Ireland’s Competitive Scorecard 2011 assesses the country’s performance using 127 statistical indicators - drawn from a range of data sources, including Forfás, OECD, Eurostat and CSO - that provide insights into its ability to compete on world markets.
The report indicates mixed competitiveness performance for Ireland in 2011. It finds that export focused enterprise sectors are performing strongly and that growth in exports has been helped by reductions in the cost base for firms, as well as improvements in productivity. Due to lower costs and higher productivity, unit labour costs fell in 2010.
However, high public debt, falling investment, and shortages of credit all weaken the competitive position and Ireland remains an expensive country in which to do business, says the report.
“Ireland’s Competitive Scorecard provides us with a clear view of our competitive strengths and weaknesses,” said Dr Don Thornhill, chairman, NCC. “The country faces undisputable challenges and there are seven priority competitiveness areas of concern.
“While significant progress has been made, Ireland has much further to go if we are to deliver long lasting competitiveness and sustainable growth. We need to continue the emphasis on expanding exports through increasing productivity in all sectors of the economy and through developing new exports businesses and sectors. ”
Martin Shanahan, chief Executive, Forfás, said the “unsustainable nature of the domestically driven growth” during the second half of the 2000s had brought home the role of exports in delivering sustainable economic growth and has reiterated the central importance of competitiveness.
“Exports are currently the only source of economic growth, and improving our competitiveness is essential to growing our exports,” he said. “It is an opportune time, therefore, to identify and agree a set of ambitious, key competitiveness targets for Ireland that are within domestic policy control, and to put in place a plan to deliver on these targets. It is critical that we provide Ireland’s businesses with every possible competitive advantage.”
Seven priority areas
The seven priority competitiveness areas named by the report are: cost of doing business; productivity and innovation; access to credit; labour activation; taxation policy; education; and infrastructure.
Cost of doing business - the report says that while though prices in Ireland have fallen since 2008, the cost of a range of business inputs remain relatively expensive compared to those in other countries with which we are competing. High cost areas include property costs, calls from landlines and legal fees.

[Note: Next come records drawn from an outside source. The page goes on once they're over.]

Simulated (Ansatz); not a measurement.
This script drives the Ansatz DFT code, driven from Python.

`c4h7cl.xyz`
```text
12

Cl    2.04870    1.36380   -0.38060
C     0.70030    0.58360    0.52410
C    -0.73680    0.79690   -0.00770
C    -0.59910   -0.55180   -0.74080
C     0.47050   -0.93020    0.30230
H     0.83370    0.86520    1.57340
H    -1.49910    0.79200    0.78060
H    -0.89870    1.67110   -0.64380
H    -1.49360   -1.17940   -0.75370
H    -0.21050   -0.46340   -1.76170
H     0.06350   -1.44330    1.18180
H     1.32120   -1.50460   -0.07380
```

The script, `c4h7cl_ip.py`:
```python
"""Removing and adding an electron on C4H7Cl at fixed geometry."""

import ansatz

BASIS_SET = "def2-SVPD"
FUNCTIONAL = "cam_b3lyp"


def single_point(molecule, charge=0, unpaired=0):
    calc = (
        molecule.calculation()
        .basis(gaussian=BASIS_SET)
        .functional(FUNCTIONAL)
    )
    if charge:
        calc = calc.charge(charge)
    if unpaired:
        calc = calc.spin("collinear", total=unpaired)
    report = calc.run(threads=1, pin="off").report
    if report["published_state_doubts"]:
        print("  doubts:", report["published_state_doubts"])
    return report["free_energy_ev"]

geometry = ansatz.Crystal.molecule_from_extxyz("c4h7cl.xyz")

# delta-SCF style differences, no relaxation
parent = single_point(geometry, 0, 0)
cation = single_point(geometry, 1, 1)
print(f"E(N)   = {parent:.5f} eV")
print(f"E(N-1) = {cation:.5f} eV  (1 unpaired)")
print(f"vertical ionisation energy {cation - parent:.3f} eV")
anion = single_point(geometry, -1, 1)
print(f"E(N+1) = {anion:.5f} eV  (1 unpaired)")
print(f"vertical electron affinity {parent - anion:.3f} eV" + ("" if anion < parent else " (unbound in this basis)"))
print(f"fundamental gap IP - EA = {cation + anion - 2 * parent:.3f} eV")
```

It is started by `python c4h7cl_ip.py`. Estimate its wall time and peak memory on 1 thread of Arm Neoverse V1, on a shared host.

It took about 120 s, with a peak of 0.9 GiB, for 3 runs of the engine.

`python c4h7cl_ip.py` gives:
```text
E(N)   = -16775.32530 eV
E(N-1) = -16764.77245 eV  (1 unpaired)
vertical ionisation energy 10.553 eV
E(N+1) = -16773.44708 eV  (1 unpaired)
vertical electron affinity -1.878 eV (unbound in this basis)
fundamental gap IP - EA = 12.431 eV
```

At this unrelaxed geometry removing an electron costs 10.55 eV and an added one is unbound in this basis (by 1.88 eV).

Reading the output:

Productivity and innovation - "Ireland needs to complement the reduction in costs which is currently underway with a renewed focus on enhancing productivity. Irish productivity levels remain below OECD average. However, there has been a reversal of the negative productivity growth experienced between 2005 and 2009."
Access to credit - the annual rate of change in lending to the non-financial corporate sector has been negative since late 2009 and the contraction in lending to this sector has continued in recent months, says the report, adding that the difficulties in the banking sector are likely to lead to continued difficulties for the SME sector in accessing credit supply.
Labour activation - unemployment, youth unemployment and long term unemployment have all increased substantially since 2007. Age and education attainment are strong determinants of unemployment, according to the report.
Taxation policy - "Average and marginal income tax rates on labour have been increasing. High marginal income tax rates reduce the incentive to work and to invest in education, training and business expansion. Maintaining a pro-enterprise taxation system while broadening the tax base is central to repairing the public finances."
Education - while average educational attainment has improved significantly in the last two decades, challenges persist at primary school level, with 9-11 year students receiving fewer hours of tuition in maths and science than most other OECD countries; at second level there is a persistence of early school leavers and Ireland performs poorly in the OECD PISA studies; and at third level there are significant funding challenges.
Infrastructure - the report notes that Ireland’s perceived performance across several infrastructure areas ranks below the OECD and euro averages. Ireland’s distribution infrastructure is perceived poorly and, while the score in air and water transport has improved, it remains below the performance of comparator countries. The quality of Ireland’s energy infrastructure is also perceived to be weak. "World class telecommunications are vital to our ability to do business and Ireland ranks poorly in this regard and lags behind leading countries in terms of upgrading the local broadband access network to fibre and on offering very fast broadband speeds over fibre."
The NCC will be publishing Ireland’s Competitiveness Challenge report later in the year, which will outline detailed recommendations on addressing Ireland’s competitiveness issues.